Why 2026 could be the year the market turns
How policy, land and confidence will shape the recovery
By Tim Foreman, Managing Director of Land and New Homes, LRG
In property sales there are people who need to move and people who want to move. In the last few years, only those who have had to move have been active. Once conditions improve, those who want to move return to the show homes too. That shift creates a positive market: it increases the customer base, keeps chains intact and reduces fall throughs. It does not require a revolution in economics to trigger that change – a further modest reduction in interest rates early next year could be enough to move us over the line. On that basis, I expect to see a noticeably stronger market in early 2026.
From need to want: unleashing demand
If borrowing costs ease following the Bank of England Monetary Policy Committee decision on 18 December and inflation remains under control, discretionary movers will come back into the market. Many are waiting for the final interest rates reduction this year a clearer signal that era of expensive mortgage is far behind us.
Once they return, chains will lengthen, stock will turn more quickly and the market will feel less fragile. That is the moment when policy choices made in 2024 and 2025 will be tested, because the real question is not whether demand will return, but whether supply can keep pace.
Supply, land and the weight of regulation
Today there are enough new homes to meet demand in many areas, but only for the short term. Years of mixed messages about housing, together with layer upon layer of regulation, have slowed development activity. Costs have risen sharply, and so too have requirements such as biodiversity net gain, affordable housing and building safety regulations.

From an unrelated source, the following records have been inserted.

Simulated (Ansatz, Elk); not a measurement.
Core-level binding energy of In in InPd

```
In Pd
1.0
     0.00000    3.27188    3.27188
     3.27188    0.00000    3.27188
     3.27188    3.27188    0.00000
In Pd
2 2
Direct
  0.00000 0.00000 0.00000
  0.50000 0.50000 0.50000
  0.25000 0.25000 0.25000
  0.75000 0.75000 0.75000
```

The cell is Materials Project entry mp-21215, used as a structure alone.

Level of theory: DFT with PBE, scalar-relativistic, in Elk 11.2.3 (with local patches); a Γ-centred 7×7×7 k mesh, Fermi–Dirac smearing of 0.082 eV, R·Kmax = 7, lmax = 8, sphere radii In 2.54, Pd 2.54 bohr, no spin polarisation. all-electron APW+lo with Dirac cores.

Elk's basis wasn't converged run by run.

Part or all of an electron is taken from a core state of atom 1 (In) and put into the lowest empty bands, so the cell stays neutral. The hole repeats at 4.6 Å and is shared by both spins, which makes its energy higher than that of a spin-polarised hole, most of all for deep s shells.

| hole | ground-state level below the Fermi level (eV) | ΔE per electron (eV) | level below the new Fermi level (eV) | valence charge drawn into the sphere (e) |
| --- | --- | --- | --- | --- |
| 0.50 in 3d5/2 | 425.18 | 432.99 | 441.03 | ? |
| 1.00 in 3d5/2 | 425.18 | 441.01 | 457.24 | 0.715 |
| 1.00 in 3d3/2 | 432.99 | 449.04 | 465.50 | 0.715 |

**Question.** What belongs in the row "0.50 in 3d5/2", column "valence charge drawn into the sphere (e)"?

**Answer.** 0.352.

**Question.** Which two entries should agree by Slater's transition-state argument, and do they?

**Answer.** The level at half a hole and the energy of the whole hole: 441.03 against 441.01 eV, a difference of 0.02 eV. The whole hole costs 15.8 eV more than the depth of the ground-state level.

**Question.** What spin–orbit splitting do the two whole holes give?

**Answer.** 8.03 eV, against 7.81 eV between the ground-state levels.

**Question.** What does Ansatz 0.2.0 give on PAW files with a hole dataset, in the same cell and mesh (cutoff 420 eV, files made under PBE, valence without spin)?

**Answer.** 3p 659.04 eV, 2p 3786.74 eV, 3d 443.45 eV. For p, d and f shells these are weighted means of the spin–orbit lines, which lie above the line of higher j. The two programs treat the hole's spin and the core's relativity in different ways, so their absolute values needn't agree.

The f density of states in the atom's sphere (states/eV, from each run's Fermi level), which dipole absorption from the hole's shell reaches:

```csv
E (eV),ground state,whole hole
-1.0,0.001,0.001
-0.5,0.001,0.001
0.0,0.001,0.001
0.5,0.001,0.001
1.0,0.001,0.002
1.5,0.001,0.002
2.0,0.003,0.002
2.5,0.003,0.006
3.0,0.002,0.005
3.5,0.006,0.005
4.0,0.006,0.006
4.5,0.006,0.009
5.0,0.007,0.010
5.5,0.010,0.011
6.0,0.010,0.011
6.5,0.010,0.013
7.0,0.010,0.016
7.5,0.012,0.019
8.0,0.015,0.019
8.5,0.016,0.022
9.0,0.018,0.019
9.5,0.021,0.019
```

At the start of this process is land values. The cumulative effect of regulation has reduced what developers can afford to pay for land. A landowner with a strong income from their core business will not sell for half of what they were led to expect. If that gap is not lessened, sites will remain in agricultural/commercial use and a shortage of consented, developable land will stall the market.
The recent action taken in London shows that the government understands the problem. Once put into practice, reduced affordable housing requirements, lower Community Infrastructure Levy in some locations and more flexible design standards will begin to unlock stalled schemes. A similar, carefully calibrated approach will be needed elsewhere if ministers are serious about achieving 1.5 million homes this Parliament.
Affordable housing, S106 and confidence
It is not only the level of affordable housing that matters, but the way it is funded. Registered providers are finding it harder to commit to new Section 106 homes due to a lack of funds, and developers are increasingly left with affordable units that have no obvious buyer. We need a realistic conversation about how S106 homes are priced and supported.
At the same time, many households are hesitating because of the wider cost of living. If government wants 2026 to be the year that first time buyers return in force, it will need to address this problem. A refreshed Help to Buy style scheme or a time limited Stamp Duty holiday for first time buyers would certainly help. There is also a case for recycling receipts from earlier Help to Buy loans to support the next generation, who in many areas face tougher deposit hurdles than those to benefited from Help to Buy (2013-2021).
Policy risks and wild cards
The one thing the property market does not need in 2026 is further legislation. Additional regulatory burdens would be a tipping point for many schemes. Policy now needs to focus on removing friction in the system, not adding to it.
New towns will be part of the long term answer if we are to deliver more than 400,000 homes a year, but they will not help meet housing targets in the remaining 3 ½ years of this Parliament. Infrastructure, land assembly and governance mean long lead times. Interim policies that allow central government to call in applications near proposed new towns may even reduce delivery in those areas in the short term.
We should also watch the transition from leasehold to commonhold. From my experience, the existing leasehold system usually works well for flat owners and the more extreme examples of poor practice are not the norm. Commonhold may look attractive in theory, but shared responsibility for major works is difficult to manage in practice. You cannot mend a roof by committee. If the shift is not handled carefully, it could unsettle buyers in an already fragile flats market.
What needs to happen next
If I had to pick one action for 2026, it would be a genuine reduction in the regulatory burden across planning and development, combined with targeted support for first time buyers. That means following through on promises to cut red tape at every stage of the planning cycle, revisiting the cumulative impact of requirements on viability and giving households a reason to believe that now is the right time to move.
Do that, and when demand moves from need to want, the new homes sector will be ready to respond rather than left struggling to catch up.